Feb 28, 2011

 
 
 
As a fitting close to Black History Month, actor Idris Elba was the featured speaker for the Lens Project's "Artist Spotlight" series. Held at the Paul Robeson Center of Rutgers University's Newark campus this past Thursday evening, the lecture was moderated by Ms. Baraka Sele, the current Assistant Vice President of Programming of the New Jersey Performing Arts Center (NJPAC).

On his most prolific role as Stringer Bell on HBO's 'The Wire'

"I was a huge fan of Stringer Bell being killed off right at the height of his popularity. I commend the writers for a realistic view of living a life of crime…as a drug dealer you either end up dead or in prison."

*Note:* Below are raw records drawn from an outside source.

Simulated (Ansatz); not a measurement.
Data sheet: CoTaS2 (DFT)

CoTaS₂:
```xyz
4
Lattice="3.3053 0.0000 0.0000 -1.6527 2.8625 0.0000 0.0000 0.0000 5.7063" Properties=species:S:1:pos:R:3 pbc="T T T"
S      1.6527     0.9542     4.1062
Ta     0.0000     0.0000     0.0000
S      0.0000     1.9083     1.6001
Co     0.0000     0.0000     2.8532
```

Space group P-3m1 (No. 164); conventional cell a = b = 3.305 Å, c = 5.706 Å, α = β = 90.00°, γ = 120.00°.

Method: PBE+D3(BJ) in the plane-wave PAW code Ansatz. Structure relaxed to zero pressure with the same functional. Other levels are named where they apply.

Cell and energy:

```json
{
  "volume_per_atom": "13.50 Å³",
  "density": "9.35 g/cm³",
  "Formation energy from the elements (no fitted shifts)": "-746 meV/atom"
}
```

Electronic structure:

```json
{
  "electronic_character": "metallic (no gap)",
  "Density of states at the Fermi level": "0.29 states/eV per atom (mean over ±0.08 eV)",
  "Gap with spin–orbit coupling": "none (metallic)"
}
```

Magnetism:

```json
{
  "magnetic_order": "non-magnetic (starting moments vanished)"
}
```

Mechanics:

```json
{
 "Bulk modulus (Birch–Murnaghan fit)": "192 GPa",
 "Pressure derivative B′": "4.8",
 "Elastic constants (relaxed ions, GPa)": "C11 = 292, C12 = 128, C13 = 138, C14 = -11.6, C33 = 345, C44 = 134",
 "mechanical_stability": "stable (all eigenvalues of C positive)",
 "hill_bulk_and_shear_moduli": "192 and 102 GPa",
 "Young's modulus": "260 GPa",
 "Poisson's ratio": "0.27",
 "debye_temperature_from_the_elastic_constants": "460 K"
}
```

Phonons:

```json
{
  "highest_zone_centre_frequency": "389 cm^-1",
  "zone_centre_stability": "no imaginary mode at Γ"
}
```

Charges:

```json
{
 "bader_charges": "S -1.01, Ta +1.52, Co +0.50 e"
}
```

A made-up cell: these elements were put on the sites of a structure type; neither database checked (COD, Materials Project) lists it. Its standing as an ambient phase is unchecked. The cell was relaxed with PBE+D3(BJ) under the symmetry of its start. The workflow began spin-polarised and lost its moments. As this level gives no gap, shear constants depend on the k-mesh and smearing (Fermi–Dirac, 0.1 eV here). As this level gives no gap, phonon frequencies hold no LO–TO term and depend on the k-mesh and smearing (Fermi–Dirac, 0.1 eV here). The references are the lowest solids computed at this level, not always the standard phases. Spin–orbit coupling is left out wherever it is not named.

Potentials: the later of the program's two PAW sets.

On the Golden Globes and this year's Oscar 'white-out'

"Halle Berry and I were the only two black actors nominated for this year's Golden Globes (Idris for Luther and Halle for Frankie & Alice). The Oscars aren't designed for us…let's focus on making more films."

On the controversy surrounding his role as Heimdall, in the upcoming "Thor"

"It's so ridiculous. We have a man (Thor) who has a flying hammer, and wears horns on his head and yet me being an actor of African descent playing a Norse god is unbelievable? I mean, Cleopatra was played by Elizabeth Taylor and Ghandi was played by Ben Kingsley"

On the Spike Lee vs. Tyler Perry debate

"Can I be candid?" he asks before turning to face the audience directly. "I don't like all of Tyler Perry's films. Yes, I did work with Tyler for "Daddy's Little Girls" because it portrayed a positive image of a black father. I am happy for Tyler's success…we need Tyler Perry…by going to support his movies, we need to show economic strength. But we are also responsible for elevating film. I'm not with buffoonish characters like Madea or Big Momma."

By the end of the lecture, it was clear that Idris Elba hasn't been coasting on just his good looks. Thoughtful, resourceful, and humble, Idris Elba continues the legacy of strong and positive depictions of black masculinity in Hollywood.

In other news, Idris has just been cast in the, not quite Alien prequel,  Ridley Scott helmed Prometheus. He joins Noomi Rapace (Girl With The Dragon Tattoo), Michael Fassbender (X:Men First Class) and Charlize Theron (Hancock).